ONNX Runtime load-time CPU DoS with nested If graphs
This repo contains a small ONNX test case for a load-time CPU denial of service in ONNX Runtime. These files are not useful ML models. Do not put them in an auto-loading or production model pipeline.
Short version
poc_deep_d20.onnx is a 3.6 KB ONNX file that:
- passes
onnx.checker.check_model(path, full_check=True); - is accepted by
onnxruntime.InferenceSession(path); - spends about 56 seconds building the session on
onnxruntime==1.26.0/onnx==1.21.0; - prints no warning or error while it is doing the work.

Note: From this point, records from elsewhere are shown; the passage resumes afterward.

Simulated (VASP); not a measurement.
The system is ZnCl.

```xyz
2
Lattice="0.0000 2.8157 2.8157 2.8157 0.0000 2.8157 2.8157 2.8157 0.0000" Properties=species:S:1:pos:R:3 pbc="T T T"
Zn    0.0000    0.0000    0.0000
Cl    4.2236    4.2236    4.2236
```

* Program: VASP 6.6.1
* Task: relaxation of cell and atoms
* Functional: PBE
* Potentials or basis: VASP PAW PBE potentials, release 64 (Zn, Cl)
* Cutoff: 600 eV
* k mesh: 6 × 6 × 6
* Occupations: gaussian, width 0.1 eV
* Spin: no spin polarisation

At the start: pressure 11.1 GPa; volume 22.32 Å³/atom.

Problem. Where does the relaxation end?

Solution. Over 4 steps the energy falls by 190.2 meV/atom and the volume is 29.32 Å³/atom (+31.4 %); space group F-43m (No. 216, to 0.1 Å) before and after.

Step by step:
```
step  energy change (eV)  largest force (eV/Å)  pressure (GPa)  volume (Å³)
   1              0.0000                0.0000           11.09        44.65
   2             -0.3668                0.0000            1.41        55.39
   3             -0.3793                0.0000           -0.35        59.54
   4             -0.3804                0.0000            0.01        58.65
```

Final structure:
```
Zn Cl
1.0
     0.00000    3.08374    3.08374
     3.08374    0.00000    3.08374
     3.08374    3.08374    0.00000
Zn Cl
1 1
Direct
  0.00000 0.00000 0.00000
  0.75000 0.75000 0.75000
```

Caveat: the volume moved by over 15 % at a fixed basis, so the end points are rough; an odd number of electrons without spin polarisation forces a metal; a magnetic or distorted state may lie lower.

The matching flat control file loads in about 4 ms on the same machine. That makes the deep file about 14,000 times slower to load, even though it is still only a few kilobytes.
The problem is not graph optimization. Loading with
ORT_DISABLE_ALL takes about the same amount of time as ORT_ENABLE_ALL.
Increasing intra_op_num_threads and inter_op_num_threads also does not
help. The slow path is graph type/shape inference during session creation.
Files in this repo
| File | Size | SHA-256 |
|---|---|---|
poc_deep_d18.onnx |
3287 B | f3bd63087ea131ccdec2d9d9051f5232f8a1bbe5f562b61b1cbefd77a308536b |
poc_deep_d20.onnx |
3613 B | f351044c5f54c783b749b67b78dddb049fd5ef5eb917bf0b0dbbf588dcdb5d85 |
poc_flat_control_d20.onnx |
1471 B | 905d8b189f5ac3a629dc72dd2f81fb6c1c8b33c45d3ebd8ffd28733e9ac48324 |
build_poc.py |
rebuilds the ONNX files from a depth value | |
verify_poc.py |
checks the models and times session creation | |
requirements.txt |
versions used for the timings below |
poc_deep_d18.onnx is included as a quicker check. It shows the same bug
class but takes less time to load. poc_flat_control_d20.onnx has no deep
nested control flow and is there as the baseline.
Reproduce
Use a throwaway virtual environment:
pip install -r requirements.txt
python verify_poc.py
Expected shape of the output on a current x86_64 machine:
[poc_deep_d20.onnx]
size : 3613 bytes
onnx.checker : ACCEPTED
ORT load (ENABLE_ALL) : 56.12 s
ORT load (DISABLE_ALL): 59.68 s
[poc_flat_control_d20.onnx]
size : 1471 bytes
onnx.checker : ACCEPTED
ORT load (ENABLE_ALL) : 0.004 s
ORT load (DISABLE_ALL): 0.004 s
amplification (deep load / flat load, ENABLE_ALL):
poc_deep_d20.onnx ~14099x (56.12s vs 0.004s)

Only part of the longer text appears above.